Algernon Charles Swinburne was one of the most controversial literary figures of the Victorian period. His first collection of poetry, Poems and Ballads Series 1, caused outrage on its publication in 1866 due to the frank sexuality of its subject matter. Inspired in part by the greater license of French writers, especially Charles Baudelaire (1821-1867), whose Les Fleurs du mal (1857) was an important influence, Swinburne interrogated the darker side of sexual love and emotion in poems that featured, among other things, lesbianism, necrophilia, and sado-masochism. Particularly galling to his critics was the fact that subjects generally considered beyond the pale were celebrated in verse that showed a brilliant mastery of poetic form. Swinburne’s superb metrical capability, fluent lyricism, and consummate craftsmanship challenged the convention that only low, coarse, and reprehensible forms of expression could communicate matter deemed dubious or morally improper. In this and subsequent verse collections, Swinburne’s mastery of poetic forms such as the sestina, ballade, border ballad, canzone, sonnet, and roundel helped spur successors such as Ernest Dowson (1867-1900), Edmund Gosse (1849-1928), Agnes Mary Frances Robinson (1857-1944), and Oscar Wilde (1854-1900) to their own experimentation with traditional forms. Many decadent poets were also indebted to Swinburne’s sexual daring, which made it easier for them to tackle provocative subjects, although none of their poems would ever raise the storm generated by Swinburne’s first volume. The variety of mood and tone in Swinburne’s verse ensured that his rhythms and cadences echo in many late-Victorian poets.

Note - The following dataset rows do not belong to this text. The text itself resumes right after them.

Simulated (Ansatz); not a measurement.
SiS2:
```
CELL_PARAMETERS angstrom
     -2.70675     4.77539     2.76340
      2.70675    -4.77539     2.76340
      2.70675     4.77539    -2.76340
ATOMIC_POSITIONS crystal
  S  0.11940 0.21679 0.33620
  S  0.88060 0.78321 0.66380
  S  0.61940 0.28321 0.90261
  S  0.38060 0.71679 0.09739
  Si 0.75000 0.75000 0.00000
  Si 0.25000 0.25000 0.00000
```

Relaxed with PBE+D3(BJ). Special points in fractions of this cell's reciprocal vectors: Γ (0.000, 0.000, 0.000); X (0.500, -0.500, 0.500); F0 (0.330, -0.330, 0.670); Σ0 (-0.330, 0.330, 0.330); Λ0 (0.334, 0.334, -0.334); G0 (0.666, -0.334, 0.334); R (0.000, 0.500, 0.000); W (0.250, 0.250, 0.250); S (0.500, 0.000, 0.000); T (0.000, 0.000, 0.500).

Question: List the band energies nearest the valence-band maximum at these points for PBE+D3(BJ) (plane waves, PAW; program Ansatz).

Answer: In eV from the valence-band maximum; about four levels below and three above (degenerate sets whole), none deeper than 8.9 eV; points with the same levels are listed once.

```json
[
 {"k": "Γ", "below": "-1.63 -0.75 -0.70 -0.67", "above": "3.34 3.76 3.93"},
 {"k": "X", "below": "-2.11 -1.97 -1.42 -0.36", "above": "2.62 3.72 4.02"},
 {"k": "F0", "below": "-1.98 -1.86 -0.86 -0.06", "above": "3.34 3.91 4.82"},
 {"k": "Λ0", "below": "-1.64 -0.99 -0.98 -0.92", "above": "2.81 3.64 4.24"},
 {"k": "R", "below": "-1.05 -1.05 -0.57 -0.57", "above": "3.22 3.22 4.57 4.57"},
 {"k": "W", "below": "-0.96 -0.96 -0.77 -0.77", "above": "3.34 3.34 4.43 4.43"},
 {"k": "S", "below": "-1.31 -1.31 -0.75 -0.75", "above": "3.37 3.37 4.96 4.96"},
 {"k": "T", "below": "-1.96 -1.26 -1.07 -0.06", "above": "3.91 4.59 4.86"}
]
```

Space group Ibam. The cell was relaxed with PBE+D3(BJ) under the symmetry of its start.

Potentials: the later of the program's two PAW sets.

Poems and Ballads Series 2 (1878), predominantly elegiac and wistful in tone, strikes a very different note from its better-known predecessor, and arguably inspires the reflective melancholy and nostalgia of many fin-de-siècle lyrics. Swinburne was also a distinguished critic who wrote the first English review of Baudelaire’s poems (1862) and the first literary monograph on William Blake (1868). Part influenced by the art and literary criticism of the French writer Théophile Gautier, he pioneered an impressionistic “aesthetic” style of prose that, perfected by Walter Pater (1839-1894), would be taken up with diverse variations by a host of late nineteenth-century writers including Vernon Lee (1856-1935), Arthur Symons (1865-1945), and W. B. Yeats (1865-1939).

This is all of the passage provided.